Texas Chain Saw Massacre's Director Also Helmed Freddy Krueger's Overlooked Origin Story
Horror fans know the origin story of Freddy Krueger quite well. In the town of Springwood, Ohio, Freddy was a notorious child murderer who stalked and killed kids for years. He was caught by the police, but was released on an unspecified technicality. With Freddy back on the loose, the parents of his victims — as well as other angered parents in the area — formed a posse to track him down and burn him alive. Freddy's ghost, however, escaped into the realm of dreams, where he lived on as a literal nightmare. In Wes Craven's 1984 film "A Nightmare on Elm Street," audiences learned in detail what Freddy's ghost could do inside kids' dreams. When you die in your dream, you die for real.
Over the course of many "Nightmare on Elm Street" sequels, audiences got to know a little bit more about Freddy's origins. In "A Nightmare on Elm Street 5: The Dream Child" (1989), we learned that Freddy's mother was a nun and that his father was one of a hundred asylum inmates who sexually assaulted her. In "Freddy's Dead: The Final Nightmare" (1991), we learned that he was a bad egg from the start, killing animals for fun and savoring the physical abuse he took from his foster parents. Freddy eventually moved on to killing people.
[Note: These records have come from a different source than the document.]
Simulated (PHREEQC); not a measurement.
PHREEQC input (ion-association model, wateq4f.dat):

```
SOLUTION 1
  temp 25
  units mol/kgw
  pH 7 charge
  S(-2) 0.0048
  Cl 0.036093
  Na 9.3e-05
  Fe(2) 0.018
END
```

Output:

Before those films, however, attentive audiences were made savvy to Freddy's trial, escape, and ultimate murder in an episode of the little-talked-about TV series "Freddy's Nightmares." In that show's debut episode, called "No More Mr. Nice Guy" (October 9, 1988), Englund played a pre-death Freddy escaping into the world after he was released on that pesky aforementioned technicality. Tobe Hooper, the director of "The Texas Chain Saw Massacre" and "Poltergeist," helmed the pilot episode.
Freddy's origin was explored in the pilot episode of Freddy's Nightmares
"Freddy's Nightmares" was conceived as an anthology series along the lines of "Tales from the Crypt" and "Tales from the Darkside." Freddy (Englund) was to serve as the Cryptkeeper-like host, introducing various tales of horror and mayhem. Freddy himself was only the subject of two episodes of "Freddy's Nightmares," and they serve as canonical extensions of the extant "Nightmare on Elm Street" universe.
In "No More Mr. Nice Guy," it's revealed that a young cop named Tim (Ian Patrick Williams) apprehended Freddy after he attempted to murder his twin daughters. In his rage, however, Tim failed to read Freddy his rights. Although a slideshow of Freddy's many underage victims was presented at trial, and Freddy felt no remorse for his violence, he was still released because of Tim's mistake. At the end of the pilot, the cops and several local parents find Freddy in a boiler room. He announces that he hasn't been caught and mocks the parents. Tim pours gasoline on Freddy, and Freddy sits there laughing. When Tim sets him on fire, Freddy announces that he is free. Later, in "Freddy's Dead," it will be revealed that Freddy had been consorting with eerie supernatural entities called dream demons, and his death was merely the only way for him to pass into the dream realm.
The episode ends with a bookend sequence where Freddy, now fully scarred up, menacingly intones that "That was then, this is now." And then, after slicing himself open and feeling no pain, he says, "Springwood's nightmares are just beginning." Not a bad way to start a TV series. The episode was co-written by Michael de Luca, who would also go on to write "Freddy's Dead: The f."
Freddy returned in Sister's Keeper
Anthology horror shows were big business in the late '80s and throughout the '90s, and it was an exciting time. Because each episode required a whole new cast, every single one of these shows sported a wide variety of notable talent, both established and up-and-coming. HBO's "Tales from the Crypt" fetched the highest-profile actors, but "Freddy's Nightmares" did okay as well. The show's second episode starred a young John Cameron Mitchell. In other episodes, sharp-eyed fans will notice actors like Lori Petty, Mariska Hargitay, Diane Franklin, Bill Moseley, Jeffrey Combs, and even a young Brad Pitt (!).
Freddy would introduce each episode, but mostly stayed away from the central action, allowing ironic fate to mutilate its characters instead. Freddy, however, did return for the seventh episode of the series, called "Sister's Keeper" (November 19, 1988). That episode was about Tim's twin daughters, Lisa and Merit (Hili Park and Gry Park), finding that Freddy is stalking them in their dreams. The events of "Sister's Keeper" immediately follow the pilot episode, but take place before the first "Nightmare on Elm Street." The story, also penned by de Luca, is merely about how the twins find a way to combat Freddy.
"Freddy's Nightmares" was a modest success, lasting for 44 episodes over its two seasons. It was canceled in March of 1990, after the release of "Elm Street 5," but before "Freddy's Dead." Sadly, the show was never made widely available on home video, with only five episodes making their way to VHS. No DVDs were ever released in North America, apart from a few special features on "Nightmare" movie box sets. Resourceful internet sleuths, however, may be able to track down the series. And it's certainly worth tracking down.